Tamazghaⵜⴰⵎⴰⵣⵖⴰ

Persons / warrior, ruler

al-Kahina

ⴷⵉⵀⵢⴰ · Dihya · الكاهنة · Dahia · Kahena · Damya

c. 7th centuryc. 703

Dihya, known to the Arab chroniclers as al-Kahina — "the priestess" or "the soothsayer" — was a Berber queen who led the indigenous resistance to the Umayyad conquest of north Africa from her stronghold in the Aurès massif during the late seventh century.

The principal medieval sources are Ibn Khaldun's Kitab al-'Ibar and the chronicles of Ibn 'Abd al-Hakam and al-Maliki, written several centuries after the events; modern reconstructions have read these accounts against archaeological and ethnographic evidence with mixed results. The Kahina is variously associated with the Jrawa Zenata confederation and with a Christian or Jewish religious affiliation, depending on the source.

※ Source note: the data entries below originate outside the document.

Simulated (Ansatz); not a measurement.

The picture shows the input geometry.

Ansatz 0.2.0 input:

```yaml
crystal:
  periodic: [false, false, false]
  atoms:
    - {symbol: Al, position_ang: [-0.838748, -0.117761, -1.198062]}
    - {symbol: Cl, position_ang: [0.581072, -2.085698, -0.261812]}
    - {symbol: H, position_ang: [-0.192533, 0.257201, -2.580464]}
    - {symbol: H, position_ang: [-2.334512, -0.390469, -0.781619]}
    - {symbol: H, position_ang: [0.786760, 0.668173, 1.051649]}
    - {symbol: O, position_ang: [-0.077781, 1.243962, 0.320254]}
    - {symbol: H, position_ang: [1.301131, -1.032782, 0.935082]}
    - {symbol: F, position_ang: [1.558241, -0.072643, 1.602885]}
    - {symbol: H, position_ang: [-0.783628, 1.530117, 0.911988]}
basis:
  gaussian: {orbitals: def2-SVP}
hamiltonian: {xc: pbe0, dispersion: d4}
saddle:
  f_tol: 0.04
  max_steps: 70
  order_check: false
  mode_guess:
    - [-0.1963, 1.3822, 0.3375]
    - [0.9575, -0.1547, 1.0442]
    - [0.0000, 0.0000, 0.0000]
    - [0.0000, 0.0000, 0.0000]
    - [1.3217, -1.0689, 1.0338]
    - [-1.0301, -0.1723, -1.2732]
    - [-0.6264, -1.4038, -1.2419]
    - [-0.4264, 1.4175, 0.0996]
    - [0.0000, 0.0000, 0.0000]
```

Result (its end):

After defeating the Umayyad commander Hassan ibn al-Nu'man at the Oued Nini around 698, she imposed a scorched-earth strategy across the Aurès to deny the Arab forces resupply, a decision that medieval and modern accounts have read both as strategic necessity and as a political miscalculation that alienated her settled subjects.

She was defeated and killed in battle around 703. Her sons were absorbed into the Umayyad command and the conquest proceeded westward to the Atlantic. In modern Amazigh political memory the Kahina is a foundational figure: warrior, queen, and ancestor of indigenous resistance.